There are people who say I have an enormous ego, not that I disagree. I’ve gone so far as to write about my ego, although in that post I attributed my ego to being an engineer. There are even a few people who believe I deserve to have a big ego. So much for truth in advertising. Still, as much as my ego doesn’t allow me to admit I sometimes fail, most of my knowledge started with failure.

I sometime wonder if this is one of the defining traits for an engineer, learning from our failures. We don’t like failure but we don’t fear it either. We spend an inordinate amount of time studying a problem to avoid failing. When we do fail, we want to understand where we went wrong.

Think of all the attempts Edison made in developing the incandescent light bulb filament. If he had been randomly trying different materials for filaments, somebody else would have eventually developed the light bulb. Instead, with each attempt he took careful notes on why it failed before he tried a different filament. We try to learn from our failures and that sets engineers in a class by themselves. 

As a teenager, I picked up a copy of George O. Smith’s, Venus Equilateral. I think it was this book that made me understand why I wanted to be an engineer. It’s a collection of short stories written between 1942 and 1945. The stories center around a space station manned with a number of bright scientists. Okay, Mr. Smith described them as scientists but it was obvious they thought like engineers.  At one point the engineers and the villains, (lawyers I believe, he was even right about that) have identical components of an alien technology. The villains are afraid to do anything to their piece of technology because they might break it. The engineers realize they probably will break the equipment but know they have to risk failure in order to improve the technology. Fear of failure was no reason not to try.

Even as a teenager, it was a foregone conclusion to me that the engineers would win, there were at least six more stories in the book and I was sure these weren’t stories about lawyers trying to patent alien technology. What I took away from the story was don’t fear failure. You can often learn more from your failures than your successes. It was that concept that sealed my desire to become an engineer. Well, that and if you don’t push the boundaries, you’re no better than a patent troll.

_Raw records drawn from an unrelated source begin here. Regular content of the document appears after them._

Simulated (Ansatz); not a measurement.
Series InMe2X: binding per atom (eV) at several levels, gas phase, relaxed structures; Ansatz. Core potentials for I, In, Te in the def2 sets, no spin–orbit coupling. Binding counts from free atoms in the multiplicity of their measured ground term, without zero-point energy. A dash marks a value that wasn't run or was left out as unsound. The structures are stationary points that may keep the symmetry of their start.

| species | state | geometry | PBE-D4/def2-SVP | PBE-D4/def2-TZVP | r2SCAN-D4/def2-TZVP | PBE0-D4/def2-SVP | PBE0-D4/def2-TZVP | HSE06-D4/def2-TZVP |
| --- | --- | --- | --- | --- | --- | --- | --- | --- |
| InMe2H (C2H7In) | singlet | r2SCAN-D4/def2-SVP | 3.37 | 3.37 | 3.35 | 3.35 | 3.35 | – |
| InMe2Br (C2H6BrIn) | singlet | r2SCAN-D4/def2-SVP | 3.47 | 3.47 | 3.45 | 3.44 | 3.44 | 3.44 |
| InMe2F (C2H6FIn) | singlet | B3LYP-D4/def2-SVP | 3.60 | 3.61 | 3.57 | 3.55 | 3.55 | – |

In a world where the concept of zero defects is being pushed into engineering because the accounting management embraces the concept, failures seem to be relegated to the same class as unspeakable evil and taxes. When it comes to production and accounting, these mistakes are definitely bad. On the other hand, if Engineers were not constantly pushing the boundaries, undaunted by failure, we would all be reading by candlelight. There will be failures and vilifying them will only cause the engineers to cover them up the same way a cat treats his litter box. The key is to keep these failures out of production.

I’m not here to denigrate Samsung. With my phone, tablet and monitor all made by Samsung, I’m almost a poster child for them. I even bought my tablet after seeing the dying throes of their Note. Consider this, were the Note problems caused by a failure or a less than fortuitous success?

essDid the engineers push the battery into failure in order to see what their safety margins were or did they verify that the battery would operate correctly in the specified environment? I don’t know but given current management trends, I’m betting on the “operate correctly in the specified environment” theory. It saves money and you don’t have to spend any time explaining that the failures were an expected outcome and provide you with far more information than success does. Of course, as we saw with the Note and its exploding batteries, the potential for disaster in this approach is high.

Failure happens but it doesn’t mean you have to endure the ridicule of your co-workers (maybe a little) or become a patent troll. Learn from your mistakes, yes, but make your failures serve as incentive in learning new skills or developing old skills. Most of my knowledge started with failure because I wasn’t about to let the failure beat me.

Don’t let me mislead you, there are some failures you can’t overcome. I still don’t understand my wife, fashion or current trends in politics. Some mysteries will always elude me.